With 30,000 trees and a history stretching back more than a thousand years, Mount Yoshino or Yoshinoyama is Japan's most celebrated cherry blossom spot. The mountain is divided into four sections from bottom to top: Shimosenbon ("Lower 1000 Trees"), Nakasenbon ("Middle 1000 Trees"), Kamisenbon ("Upper 1000 Trees") and Okusenbon ("Innermost 1000 Trees").

The trees started to open their blossoms in the lower area on April 9 this year - a late start compared to the average year. Today, the lower and middle areas were already at full bloom, and the upper area is expected to follow within two days. If the weather cooperates, the entire week should provide spectacular cherry blossom viewing conditions at Yoshinoyama.

The trees in the innermost area in the back of the mountain bloom considerably later and are not expected to reach full bloom until April 25. Moreover, the innermost area does not offer the same spectacular views that the lower three sections are famous for.

Shimosenbon (Lower 1000 Trees)
April 16, 2012 - full bloom

The trees in the lower section have reached full bloom. Their blossoms still looked sturdy and should remain attractive for several days to come. If the weather cooperates, quite a few petals could hang on even into the next weekend.

Ropeway lifting visitors from Yoshino Station higher into the Shimosenbon area
Shimosenbon shortly before the arrival of the crowds
Shimosenbon at full bloom
Pagoda on the grounds of Kinpusenji Temple

Unlike most other hanami spots in Japan - and somewhat ironically - Yoshinoyama is not dominated by the Somei Yoshino variety of cherry trees. Instead, the most numerous tree is the Yamazakura, one of Japan's native trees that actually grows in nature as opposed to human made cultivars like the Somei Yoshino.

Yamazakura blossoms are smaller and less numerous than Somei Yoshino blossoms. Furthermore, Yamazakura trees develop their coppery leaves almost simultaneously with their blossoms, giving them a less intensive look. In groups with other cherry tree varieties, they create the wonderful clouds of slightly differing hues of pink that Yoshinoyama is loved for.

Yamazakura blossoms
Somei Yoshino blossoms

Nakasenbon (Middle 1000 Trees)
April 16, 2012 - full bloom

The trees in the middle section have also reached full bloom today. One of the best and most famous views of the mountain can be enjoyed from the grounds of Yoshimizu Shrine.

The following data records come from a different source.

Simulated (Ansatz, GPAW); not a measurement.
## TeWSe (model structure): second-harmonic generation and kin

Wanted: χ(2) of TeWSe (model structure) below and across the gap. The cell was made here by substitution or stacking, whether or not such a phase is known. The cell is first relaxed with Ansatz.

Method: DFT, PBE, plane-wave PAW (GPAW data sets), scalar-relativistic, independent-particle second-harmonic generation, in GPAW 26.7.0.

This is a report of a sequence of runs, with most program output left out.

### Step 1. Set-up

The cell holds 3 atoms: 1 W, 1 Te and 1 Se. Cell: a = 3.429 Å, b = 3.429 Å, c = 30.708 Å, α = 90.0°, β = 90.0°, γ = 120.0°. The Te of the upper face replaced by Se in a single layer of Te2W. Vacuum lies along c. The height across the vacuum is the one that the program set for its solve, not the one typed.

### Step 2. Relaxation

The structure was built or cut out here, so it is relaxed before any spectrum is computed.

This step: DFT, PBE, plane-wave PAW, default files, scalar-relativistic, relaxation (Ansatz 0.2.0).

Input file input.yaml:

Clouds of slightly differing hues of pink seen from Yoshimizu Shrine

I also checked out the onsen bath of the Yumoto Honoya, one of several hotels along the slopes of Yoshinoyama. From the small, gender segregated outdoor baths it is possible to look over the sea of cherry blossoms while bathing (11:30 to 15:00 in April, 1500 yen/person for non-staying guests). What an enjoyable way to do hanami!

To my surprise, I had the bath all to myself (shortly before noon)
Conventional hanami activities in a park in the Nakasenbon area
Nyoirinji Temple on the opposite side of the valley

Kamisenbon (Upper 1000 Trees)
April 16, 2012 - approaching full bloom (50-80%)

After passing the middle area, the road up the mountain suddenly becomes steeper. This is where the upper area starts. It was difficult to generalize the state of the trees in the upper area because of the wide range of altitude (about 200 meters) and the various tree varieties present. While some trees were already at full bloom, others still had their buds closed. Overall, the trees were opening up quickly and most should reach full bloom within just a couple of days.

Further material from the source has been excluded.